“Monster” sewage treatment plant on the way for north Dublin

A €500 million (S$ 749.8 million) sewage treatment plant has been approved by An Bord Pleanala for north Dublin.

Over 14,000 local residents have protested the facility which they have labelled a ‘monster sewage plant’.

However, Irish Water have said that having ‘adequate wastewater treatment capacity is vital to protect public health, safeguard the environment and facilitate this social and economic growth’.

They also said that Ringsend’s plant is operating at over capacity.

‘Today’s announcement is a landmark planning decision for the sustainable growth of the Dublin area,’ said Sean Laffey, Irish Water’s Head of Asset Management.

‘The Great Dublin Drainage (GDD) project is vital for residential and commercial development across north Dublin and south Fingal. New homes and businesses can only be built with new wastewater infrastructure to support them.

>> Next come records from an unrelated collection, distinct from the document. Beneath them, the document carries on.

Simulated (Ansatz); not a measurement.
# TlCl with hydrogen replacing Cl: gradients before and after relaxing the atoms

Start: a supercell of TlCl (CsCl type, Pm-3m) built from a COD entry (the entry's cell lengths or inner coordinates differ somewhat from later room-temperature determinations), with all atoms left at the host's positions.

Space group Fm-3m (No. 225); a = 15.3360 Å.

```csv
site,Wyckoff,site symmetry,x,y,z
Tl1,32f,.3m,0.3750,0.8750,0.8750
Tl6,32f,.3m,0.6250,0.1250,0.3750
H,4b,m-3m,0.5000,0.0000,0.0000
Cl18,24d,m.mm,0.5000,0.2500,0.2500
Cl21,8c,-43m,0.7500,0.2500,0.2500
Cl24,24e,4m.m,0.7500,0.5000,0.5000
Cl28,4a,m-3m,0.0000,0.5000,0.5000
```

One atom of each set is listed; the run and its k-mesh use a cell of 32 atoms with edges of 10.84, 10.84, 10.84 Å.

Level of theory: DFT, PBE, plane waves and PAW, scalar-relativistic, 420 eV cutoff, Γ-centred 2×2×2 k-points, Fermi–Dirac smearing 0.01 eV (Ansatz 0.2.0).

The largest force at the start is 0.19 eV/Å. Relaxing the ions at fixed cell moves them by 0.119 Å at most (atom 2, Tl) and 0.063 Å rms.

‘GDD will also alleviate pressure within the wider wastewater network. It will help to ensure that the wastewater generated every day in our homes, schools and workplaces is treated safely, in compliance with the EU and national wastewater treatment regulations.’

A €500 million sewage treatment plant has been approved by An Bord Pleanala for north Dublin

The planning was granted on Wednesday, November 13 and is subject to conditions.

It is intended to be fully operational from 2026 in Clonshaugh and ‘will have the capacity to provide wastewater treatment for the equivalent of half a million people living and working in this area into the future’.

The plan includes a treatment facility, odour control unit and an 11km outfall sewer that is just one kilometre off Ireland’s Eye.

However, local residents have protested against the planning and have said the plant would put the health of people and wildlife at risk.

Local politicians have also submitted questions on the plant.

‘Local democracy has been ignored in this case given that there were over 14,000 objections to the application,’ the TD for Dublin Bay North said.

‘The site is simply not suitable for such a facility,’ he said. ‘Irish Water should instead have planned for multiple smaller treatment plants around the Greater Dublin Area which would be a more environmentally sustainable policy.’

Local campaigners have promised to take their opposition to Europe.